US fearful of pause in Syria aid delivery after airport attack

The Aleppo airport was being used to deliver aid to victims of last month’s earthquake, but has been closed since a suspected Israeli attack.

The Aleppo International Airport in the aftermath of a deadly earthquake.
A view of Aleppo International Airport in the aftermath of February's earthquakes [File: Firas Makdesi/Reuters]

The United States has said it would be concerned if there is a prolonged disruption to humanitarian aid deliveries in Syria after Aleppo International Airport was knocked out of service by an alleged Israeli air attack.

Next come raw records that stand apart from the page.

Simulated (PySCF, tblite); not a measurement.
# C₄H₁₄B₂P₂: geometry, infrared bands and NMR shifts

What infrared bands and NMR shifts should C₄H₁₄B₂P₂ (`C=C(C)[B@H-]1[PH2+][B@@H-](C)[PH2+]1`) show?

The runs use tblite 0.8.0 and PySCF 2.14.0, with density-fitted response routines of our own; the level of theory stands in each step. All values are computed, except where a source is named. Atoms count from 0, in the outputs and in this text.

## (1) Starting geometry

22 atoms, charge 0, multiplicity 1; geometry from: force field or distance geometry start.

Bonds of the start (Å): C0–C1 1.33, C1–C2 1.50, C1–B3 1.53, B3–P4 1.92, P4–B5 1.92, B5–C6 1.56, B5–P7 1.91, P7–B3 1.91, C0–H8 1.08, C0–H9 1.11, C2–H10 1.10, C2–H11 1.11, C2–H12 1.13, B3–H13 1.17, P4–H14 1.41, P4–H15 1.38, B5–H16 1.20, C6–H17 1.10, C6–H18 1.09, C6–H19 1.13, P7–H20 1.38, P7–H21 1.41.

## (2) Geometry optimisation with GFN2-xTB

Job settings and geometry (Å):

The airport was being used to deliver aid to victims of last month’s earthquake that killed more than 50,000 people in Turkey and Syria.

Syria’s Ministry of Transport had diverted all flights with earthquake aid to Damascus or Latakia, the United Nations said on Wednesday.

US State Department spokesperson Ned Price said that, while he could not “speak to attribution” for Tuesday’s air attack, Washington would worry if there was any lengthy halt to the flow of humanitarian aid.

The closure of the airport could have “severe humanitarian implications for people in Aleppo – one of worst earthquake-impacted governorates in the country – and could also affect the wider vulnerable population who need humanitarian assistance,” deputy UN spokesman Farhan Haq said on Wednesday.

A man walks past collapsed buildings following a devastating earthquake in the town of Jinderis, Aleppo province, Syria, Tuesday, Feb. 14, 2023. The death toll from the earthquakes of Feb. 6, that struck Turkey and northern Syria is still climbing
A man walks past collapsed buildings following a devastating earthquake in the town of Jinderes, Aleppo province, Syria [File: Ghaith Alsayed/AP Photo]

Haq said all UN Humanitarian Air Service (UNHAS) flights from Aleppo had been suspended, adding that those flights transport aid workers and life-saving supplies and must resume without delay.

“We call on all parties to abide by their obligations under international humanitarian law, including by taking all feasible precautions to spare civilians and civilian objects in the conduct of hostilities,” Haq said.

The Israeli military declined to comment on the Syrian state media accusation that it was behind the air attack.

Israel has for years been carrying out attacks against what it has described as Iran-linked targets in Syria, where Tehran’s influence has grown since it began supporting President Bashar al-Assad in the war that began in 2011.

On February 19, Israeli air attacks targeted residential areas in Damascus, killing at least five people and wounding 15, according to Syrian state news.

On January 2, the Syrian army said Israel’s military fired missiles towards the capital’s international airport, putting it out of service and killing two soldiers.

Foreign donors including the United Arab Emirates, Iran, Saudi Arabia and Algeria have flown aid into Aleppo airport since the February 6 earthquake, Syrian state media has reported.

According to UN figures, more than 8.8 million people have been affected by the earthquakes across Syria, and more than 105,000 people have been displaced.